The former Roads and Traffic Authority (RTA) has become the latest NSW agency to attract the ire of the State’s Auditor-General for failing to properly monitor its IT services contracts, and squandering tax-payer dollars in the process.
In his latest submission to Parliament, Auditor-General Peter Achterstraat has warned that flaws in the management of two long-term contracts, worth $22 million and $6.5 million each, could point to systemic failings in IT contract management across the agency, which is now called Roads and Maritime Services (RMS) following a recent restructure.
“My findings on two significant contracts made me doubt whether RTA was effectively managing its other IT services contracts and getting value for money,” he said.

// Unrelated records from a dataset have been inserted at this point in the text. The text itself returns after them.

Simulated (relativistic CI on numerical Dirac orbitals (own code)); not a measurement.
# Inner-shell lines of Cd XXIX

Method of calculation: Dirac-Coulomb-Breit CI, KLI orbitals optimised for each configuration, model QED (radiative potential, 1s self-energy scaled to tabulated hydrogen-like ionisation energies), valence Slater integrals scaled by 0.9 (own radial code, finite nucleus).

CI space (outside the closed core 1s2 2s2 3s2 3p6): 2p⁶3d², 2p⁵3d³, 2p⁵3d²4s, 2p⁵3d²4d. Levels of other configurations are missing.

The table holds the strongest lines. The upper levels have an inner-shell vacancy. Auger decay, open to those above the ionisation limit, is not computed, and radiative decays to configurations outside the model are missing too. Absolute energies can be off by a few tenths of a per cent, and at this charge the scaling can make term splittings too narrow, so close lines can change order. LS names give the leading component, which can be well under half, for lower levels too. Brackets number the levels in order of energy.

Achterstraat repeated a concern voiced earlier this month that agencies which repeatedly extend existing IT contracts, rather than taking procurements to the open market, cannot be assured that they are still achieving value for money.
He said that under one of the contracts, the RTA had “essentially set up a monopoly arrangement” by agreeing to a clause in the contract that obliged them to procure the specified type of service from the contractor only.
The report also found evidence that rebates that should have been paid by the contractor in compensation for underperformance were never chased-up. It said that performance evaluation was essentially left to the contractor itself.
In perhaps the most striking indictment against the agency’s contract oversight, the report found evidence that one contract employee had continued to invoice the RTA for two years after the expiry of their contract, and that the agency paid out as much as $122,000 for the non-existent labour.
“State government agencies are becoming increasingly reliant on private sector IT contractors to provide core operational services,” said the Auditor-General.
“It is therefore very important to have strong contract management in place for agencies to extract value for money from these often complex and long term arrangements”.
Following a restructure of the Transport cluster, however, responsibility for IT services contracts at the now Roads and Maritime Services and RailCorp will be transferred to the lead agency, Transport for NSW, as they expire.
Under the new arrangements, Transport for NSW will be responsible for all major procurements, and according to the Audit Report, it is seeking to establish whole-of-Transport contracts for IT services. The restructure came into effect on 1 November 2011.
The Auditor-General has asked the lead agency to review these contracts and report back to him before IT services procurement falls under its authority.
He has also advised the RMS and Transport for NSW to review their contract management frameworks, and the RMS make a submission to its internal auditors regarding value for money achieved under these contracts.
Elsewhere in the report, the Auditor-General reiterated his criticisms of financial reporting systems across the NSW Government, saying he found 1,256 financial misstatements, 25 of which were over $20 million, in agency submissions for 2011.
He repeated his request that that the Treasury and the Department and Premier and Cabinet lead the implementation of common financial reporting systems within each of the new Departmental clusters.
His complaints echo those of last week’s interim Schott Report, which has called on the Treasury to commence scoping for a new whole-of-government financial management system “as a matter of urgency”.